A leading consumer electronics industry researcher has said that mass market retailers run the risk of killing the goose that lays golden eggs by constantly driving down the price of flat panel TVs. He also says that in current market conditions “something has to give” for vendors and retailers to survive.
David Barnes, the Vice President, of Strategic Analysis at DisplaySearch said “Brand owners and retailers play a dangerous game when they drive flat panel display prices towards the cost of materials. In this analogy, flat panel makers are geese who create eggs that become key consumer products such as TV sets, upon which brands and retailers depend. For the past ten years or more, TFT LCD producers have let their operating profit margins fluctuate between -20% and +20% because they believed that building capacity would lead to sustainable market share and profit in some future world. The present world is neither sustainable nor profitable. In prior business cycles, leading panel makers survived several quarters of loss while key material suppliers continued to profit. This cycle looks different. Something has to give.

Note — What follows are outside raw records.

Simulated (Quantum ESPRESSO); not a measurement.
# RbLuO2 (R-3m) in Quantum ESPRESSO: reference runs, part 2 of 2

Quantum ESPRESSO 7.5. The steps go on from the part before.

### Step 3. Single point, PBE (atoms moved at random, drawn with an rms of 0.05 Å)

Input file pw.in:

One or more of three conditions must change if we want more eggs. Panel makers can write-down their assets, of course. Depreciation charges comprise about 20% of product cost for leading panel makers. In simple terms, this implies that panel makers could increase the variable portion of their product cost from 60-70% to 80-90% by eliminating depreciation charges. As shown in the following chart, that could reduce their breakeven price from a 45-65% premium range (1.45-1.65X variable cost) to a 10-25% premium range (1.10-1.25X variable cost). The problem with this, of course, is that it may become difficult to raise money for more capacity after admitting recent investments have zero value.
The second condition that could change is material cost. Unfortunately, a significant portion of fabrication material cost comes from prices for substrate glass and liquid crystals. Glass comes from an oligopoly of three suppliers. TFT glass is a golden goose for each of these companies. While they might decide to compete more on price than they have in the past, any of them would be hurt if prices fell substantially. In addition, none of them can increase substrate share substantially without significant, sustained investment. Conditions for liquid crystals are similar. There are only two major suppliers. More than one-half of total material cost comes from post-fabrication components such as optical films and supply of some of those items are dominated by a few companies with proprietary technology, also. Historical profit margins for many suppliers of glass, liquid crystals and films have remained above 30% in the worst of times. The problem is convincing them that they should share their customers’ pain or replacing them with internal supply. Neither of these is easy or quick.
The third condition that could change is price. B2C supply chains are not as short as B2B chains, so rapid price declines whipsaw brands and retailers as much as declines whipsaw panel makers. There is shared interest in gradual price changes. Slow price increases might be reasonable if brands and retailers want a range of TV sets and an adequate number to sell. On the other hand, they may face a new consumer mentality. The era of conspicuous consumption may be over: consumers used to wear designer labels proudly on the outside of their shirts, but now they wear discount labels proudly on the inside. If brands matter less than value, it may be difficult to raise panel prices. Fortunately, panel makers keep reducing cost, so they only need prices to hold steady for a while.
If I knew what three conditions would change and by how much, I could retire. I wouldn’t write it in a blog. You’ll have to think about this yourself. All I can conclude is that we all want our MTV or our YouTube or whatever, whenever and wherever we are. That will take a lot more panels that someone has to make it worthwhile for producers to make.